Once you have your requirements.txt
file, run the command:
$ pip-sync
This command will install only the packages listed in requirements.txt
and their dependencies, and remove any packages that are not listed. This ensures that you have an isolated environment with only the packages required by your project.
Example: replacing pandas with polars
If we decide to move from pandas
to polars
we update our requirement.in file:
Listing 3: requirements.in after replacing pandas with polars
polars
scikit-learn xgboost==1.7.6
and then run:
pip-compile
pip-sync
we will observe pip-sinc
doing its magic:
Found existing installation: pandas 2.0.3
Uninstalling pandas-2.0.3:
Successfully uninstalled pandas-2.0.3
Found existing installation: python-dateutil 2.8.2
Uninstalling python-dateutil-2.8.2:
Successfully uninstalled python-dateutil-2.8.2
Found existing installation: pytz 2023.3
Uninstalling pytz-2023.3:
Successfully uninstalled pytz-2023.3
Found existing installation: six 1.16.0
Uninstalling six-1.16.0:
Successfully uninstalled six-1.16.0
Found existing installation: tzdata 2023.3
Uninstalling tzdata-2023.3:
Successfully uninstalled tzdata-2023.3
Collecting polars==0.18.9 (from -r /tmp/tmpwq_lrber (line 1))
Obtaining dependency information for polars==0.18.9 from https://files.pythonhosted.org/packages/32/b7/bb1faf1741235f1147408322d1cd845e29d195e2e4dc636a3dea8b4ea119/polars-0.18.9-cp38-abi3-manylinux_2_17_x86_64.manylinux2014_x86_64.whl.metadata
Using cached polars-0.18.9-cp38-abi3-manylinux_2_17_x86_64.manylinux2014_x86_64.whl.metadata (14 kB)
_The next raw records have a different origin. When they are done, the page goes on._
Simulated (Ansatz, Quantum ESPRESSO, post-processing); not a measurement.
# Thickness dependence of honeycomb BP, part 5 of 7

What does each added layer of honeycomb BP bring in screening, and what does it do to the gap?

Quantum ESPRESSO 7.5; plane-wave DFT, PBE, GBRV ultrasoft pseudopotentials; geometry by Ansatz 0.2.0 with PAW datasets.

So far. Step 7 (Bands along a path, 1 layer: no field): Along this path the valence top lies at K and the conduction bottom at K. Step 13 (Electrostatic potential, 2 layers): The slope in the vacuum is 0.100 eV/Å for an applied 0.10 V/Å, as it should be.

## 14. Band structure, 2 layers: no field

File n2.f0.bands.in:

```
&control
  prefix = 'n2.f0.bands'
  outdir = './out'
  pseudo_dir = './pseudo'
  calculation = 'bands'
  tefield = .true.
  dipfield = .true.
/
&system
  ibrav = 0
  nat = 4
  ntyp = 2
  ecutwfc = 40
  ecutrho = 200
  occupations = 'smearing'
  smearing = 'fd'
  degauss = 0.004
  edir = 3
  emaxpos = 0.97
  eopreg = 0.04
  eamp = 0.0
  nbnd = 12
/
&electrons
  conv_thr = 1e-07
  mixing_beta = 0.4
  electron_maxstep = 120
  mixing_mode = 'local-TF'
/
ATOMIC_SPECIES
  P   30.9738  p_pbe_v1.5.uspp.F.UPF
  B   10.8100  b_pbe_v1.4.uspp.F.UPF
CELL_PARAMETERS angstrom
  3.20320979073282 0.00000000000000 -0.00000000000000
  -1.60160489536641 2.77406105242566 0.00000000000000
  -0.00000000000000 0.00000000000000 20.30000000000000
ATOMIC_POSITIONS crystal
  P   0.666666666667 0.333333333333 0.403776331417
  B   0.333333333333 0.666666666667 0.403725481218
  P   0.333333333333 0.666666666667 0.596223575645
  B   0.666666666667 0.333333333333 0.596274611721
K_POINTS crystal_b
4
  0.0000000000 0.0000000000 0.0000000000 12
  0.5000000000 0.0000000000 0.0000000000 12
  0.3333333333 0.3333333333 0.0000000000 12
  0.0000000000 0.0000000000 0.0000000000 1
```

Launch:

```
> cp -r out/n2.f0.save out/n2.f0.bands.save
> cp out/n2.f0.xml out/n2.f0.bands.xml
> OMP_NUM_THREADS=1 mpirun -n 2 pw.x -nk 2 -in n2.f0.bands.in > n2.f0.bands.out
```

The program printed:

Using cached polars-0.18.9-cp38-abi3-manylinux_2_17_x86_64.manylinux2014_x86_64.whl (19.3 MB)
Installing collected packages: polars Successfully installed polars-0.18.9
Notice how it removed all packages required only by pandas
(see Listing 2) and then installed polars
.
Alternatives to pip-tools
While pip-tools is a popular and powerful tool for managing dependencies, developers can also use alternatives such as Poetry, Pipenv, conda, and setuptools. These tools all have slightly different approaches to the problem of managing package dependencies in Python projects but pip-tools
has the advantage of being simpler and more lightweight while for instance poetry
is preferable if you also want a more complete set of features for managing not only package dependencies, but also virtual environments, package building, and publishing.
Conclusion
pip-tools provides developers with an elegant and straightforward way to manage package dependencies in their Python projects. With its advantages such as generating pinned versions, managing multiple environments, and identifying available package updates, it simplifies the work of maintaining Python projects. By using pip-tools with different commands like pip-compile
and pip-sync
, developers can effectively solve the problem of managing their project dependencies.